Tips on NOT rushing the song

Discussion in 'Mastering' started by Ben Godin, Dec 14, 2004.

  1. Ben Godin

    Ben Godin Active Member

    Hey i was reading John's (Massive Mastering) process of mastering the song and i realized that i was rushing the song because i was done in approx 25 min. I really need to slow down and listen, does or has anyone else expirienced this and if so how do you NOT rush the song, i just can't seem to stand listening to the same thing over and over, i just listen to it twice, take some mental notes on what is good and what is not, and 15 min later im done. Its not that my outcome is bad, its just that i think that i can benefit from slowing down... any tips here?
  2. Massive Mastering

    Massive Mastering Well-Known Member

    Ben - I don't think it's bad to work quickly - Once you get to familiar with a tune, that's where the objectivity gets lost.

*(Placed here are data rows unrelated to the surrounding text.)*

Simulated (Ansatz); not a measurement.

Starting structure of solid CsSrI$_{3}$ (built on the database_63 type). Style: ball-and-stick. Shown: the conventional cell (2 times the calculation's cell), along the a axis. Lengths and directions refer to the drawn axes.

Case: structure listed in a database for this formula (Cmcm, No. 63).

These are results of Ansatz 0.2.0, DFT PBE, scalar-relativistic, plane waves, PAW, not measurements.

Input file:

    I probably average between 20 & 30 minutes on any given track. On this one (a rather long song), just listening to it twice took 20 minutes. Taking additional notes another 10 or 15, leaving 20 or 25 minutes to actually get the tweaking done.

    It's not at all uncommon to turn on a tune, listen to the first verse (or if in a DAW, just "jump around" the track to check for consistency) and just "guess" at what the settings should be to finish it. I do this a lot. I'll set up the chain and make the "ballpark" adjustments without the tune actually playing. Then, I'll start playback from the top. If it sounds right, I *might* tweak it a little more, but I might leave it alone. First impressions tend to be the right impressions in many cases. Once you start overthinking and "micro-tweaking" too much, you can wind up with a mess really fast.

    Thank goodness on stuff like this (that sounds pretty nice in the first place and just needs some polish) it's fairly easy to just mentally *visualize* what the final product should sound like.
  3. Ammitsboel

    Ammitsboel Member

    Are we talking about solo work or attended sessions?
    I think first impressions are good, but i also find myself evaluating my first impresion in my head before turning the knobs or choosing a unit.

    I like to simplify things and I often get the best results by cutting off one unit in the choosen signal chain and make up* for it by adjusting the rest of the chain.

    Less units in the chain means more fidelity and puts you in more "direct contact" with the music.

    *I doesn't see it as a make up really, you are removing the fault in the chain. The right word should be correcting.
  4. Massive Mastering

    Massive Mastering Well-Known Member

    Henrik - I'm actually referring to MY first impression after setting up the chain and ballpark settings.

    I try to listen for a short time (with NO processing), "visualize" what the final product "should" sound like, then stop it and set up the chain (with the settings I *think* will work) without listening to it. When I hit PLAY again, I just tweak it quickly and then actually LISTEN to it from the start with those settings in place.

    That way, I'm getting MY first *real* impression from something that's close to being finished - If my settings worked...

    Of course, not every mix is like this, but I find myself doing this a lot with mixes that sound pretty nice from the start.

    But basically, I think we're on the same wavelength here - Assess, visualize, decide, execute, confirm.
  5. Michael Fossenkemper

    Michael Fossenkemper Distinguished past mastering moderator Well-Known Member

    I personally don't work this way. At the start of a project I hop through the whole thing to get a idea of what is what. i then take the best mix and I listen to it again. I then hop around again. This gets me into the vide of the project, unlearn what's in my head. once I tune my ears to what I have, I tweek the best song for a while. This gives me an idea of where it can go and where it shouldn't go. It also allows me to unlock the key to the project. Every project has a key, Once I find the combination, everything else moves quickly. But I can spend up to one hour on the first song.
  6. Thomas W. Bethel

    Thomas W. Bethel Well-Known Member

    I too like to listen to many cuts off the album to see what "surprises" maybe lurking in some of the tunes. I don't spend a great deal of time on any one song when I am listening but kind of do a quick quick listen to each one. Then I ask the client which one he wants to start on (if it is an attended session) or if I am doing it without a client I start on what I think will be the hardest song to master. Most cuts take about 30 to 45 minutes to master but I have worked longer and shorter depending on the quality of the incoming material.

    Hope this helps.
  7. Massive Mastering

    Massive Mastering Well-Known Member

    I should probably specify that when working on a project, I tend to work in a similar fasion as Thomas and Michael (and I would think most M.E.'s in general). I'll bounce around and try to roughly assess the project as a whole, then start concentrating on it track by track. Didn't want to give the wrong impression there...

    My comments are generally a single-track approach, but as a matter of course, taking the entire project into consideration.